Friday, April 15, 2011

The Battle That Dare Not Speak Its Name: 48 Hours in the Life of an Anti-Islamist


Phyllis Chesler

The information is in and I don’t like it one bit. On the other hand, if one remains flexible, realistic, and calm and persists in telling the truth, one may also prevail.

I am talking about the hoops one has to jump through in order to be heard on any subject having to do with Islam.

I am not talking about the Danish Mohammed cartoon controversy, the criminal trials of the heroically determined Dutchman, Geert Wilders, or the unexpectedly great Austrian, Elisabeth Sabaditsch-Wolff. I am not even talking about Lars Hedegaard of the Danish Free Speech Society, who was put on trial for making “racist” statements about Muslims, or Lars Vilks, the Swedish cartoonist, who has required 24-hour protection. I am not even talking about the high-profile and world-class beauty, Aayan Hirsi Ali, the Somali-Dutch-American feminist anti-Islamist. Nor am I talking about Random House’s 2008 decision to renege on its contract to publish “The Jewel of Medina,” a novel about Mohammed’s wife Aisha—and all because a single professor suggested via e-mail that the book “might lead to violence”—or about the Yale University Press 2009 decision to omit the Danish cartoons from a book they published about the Danish cartoon controversy; they did not even bother to tell the author.

No, I am not talking about any of this. I am only talking about what happened to me personally in the course of one 24-48 hour period.

A deservedly popular network radio program asked to interview me—but then begged me to “work with them” because they are being closely monitored in terms of their “Islamic” content. “Please be sure to say something like ‘Many Muslims are moderate,’ or ‘All Muslims are not jihadists.’” I assured him that I usually say these kinds of things anyway because I believe them—but still, a cold wind blew across my grave.

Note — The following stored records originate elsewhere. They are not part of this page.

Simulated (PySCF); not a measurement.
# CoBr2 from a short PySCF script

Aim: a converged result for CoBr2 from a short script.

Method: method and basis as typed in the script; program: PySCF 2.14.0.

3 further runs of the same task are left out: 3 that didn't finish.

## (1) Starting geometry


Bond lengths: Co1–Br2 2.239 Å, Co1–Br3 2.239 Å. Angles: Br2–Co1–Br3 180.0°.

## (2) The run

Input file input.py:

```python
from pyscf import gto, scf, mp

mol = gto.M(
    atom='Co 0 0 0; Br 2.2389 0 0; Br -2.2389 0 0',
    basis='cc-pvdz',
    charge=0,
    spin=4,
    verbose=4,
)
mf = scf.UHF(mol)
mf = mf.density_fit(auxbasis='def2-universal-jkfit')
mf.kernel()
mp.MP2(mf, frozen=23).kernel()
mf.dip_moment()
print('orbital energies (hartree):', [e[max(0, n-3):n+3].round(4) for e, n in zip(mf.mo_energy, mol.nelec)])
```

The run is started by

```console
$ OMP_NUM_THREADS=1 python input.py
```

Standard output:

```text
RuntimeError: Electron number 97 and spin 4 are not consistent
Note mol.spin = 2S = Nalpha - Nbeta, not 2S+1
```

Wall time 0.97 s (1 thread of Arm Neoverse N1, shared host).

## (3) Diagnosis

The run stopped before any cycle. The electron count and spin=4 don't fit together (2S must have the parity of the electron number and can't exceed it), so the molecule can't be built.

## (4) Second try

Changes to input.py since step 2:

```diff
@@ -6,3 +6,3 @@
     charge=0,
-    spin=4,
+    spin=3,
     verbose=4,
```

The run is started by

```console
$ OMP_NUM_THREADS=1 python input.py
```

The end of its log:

A distinguished American government publication had previously interviewed me at great length and very respectfully about honor killings. The editors ultimately asked me to participate in a debate about whether coverage of honor killings in the West “stigmatizes” Muslims. I said it did not—that if anyone was “stigmatized” it was Hindus, whose India-based honor killings are covered by the same American mainstream media which will not cover Muslim honor killings in America. Guess what? When they sent me the final version for my approval I saw that they had dropped the word “Muslim” before “honor killings” and had added a sentence that softened what I had to say about such Muslim-on-Muslim crimes. I immediately re-inserted the word “Muslim” and hope that the piece sees the light of day as I wrote it.

I believe it will. I did not raise my voice or lose patience. Calmly but firmly, I re-inserted my own words and once more explained why they were logically necessary.

But I did wonder: To what extent have the Saudis bought up our government media? Or are the same-old-same-old “politically correct” speech code censorship regulations operating behind the scenes without benefit of legislation?

Finally, on the same day, a magazine commissioned me to write a piece about honor killings but the editor asked me to “try to be balanced so that his bosses will approve the piece more easily.” I pointed out that it was an opinion piece, not a news item. I wrote the piece. It is slated to run—but alongside a piece which will oppose my point of view.

The message is clear: Either steer clear of all Muslim subjects or write only positive things about Islam. At the very least, be prepared to have a companion piece which differs from your own, not in the next issue, but right alongside you, speaking over you, as you speak. Be prepared to have to “debate” as the price for being able to present your own arguments.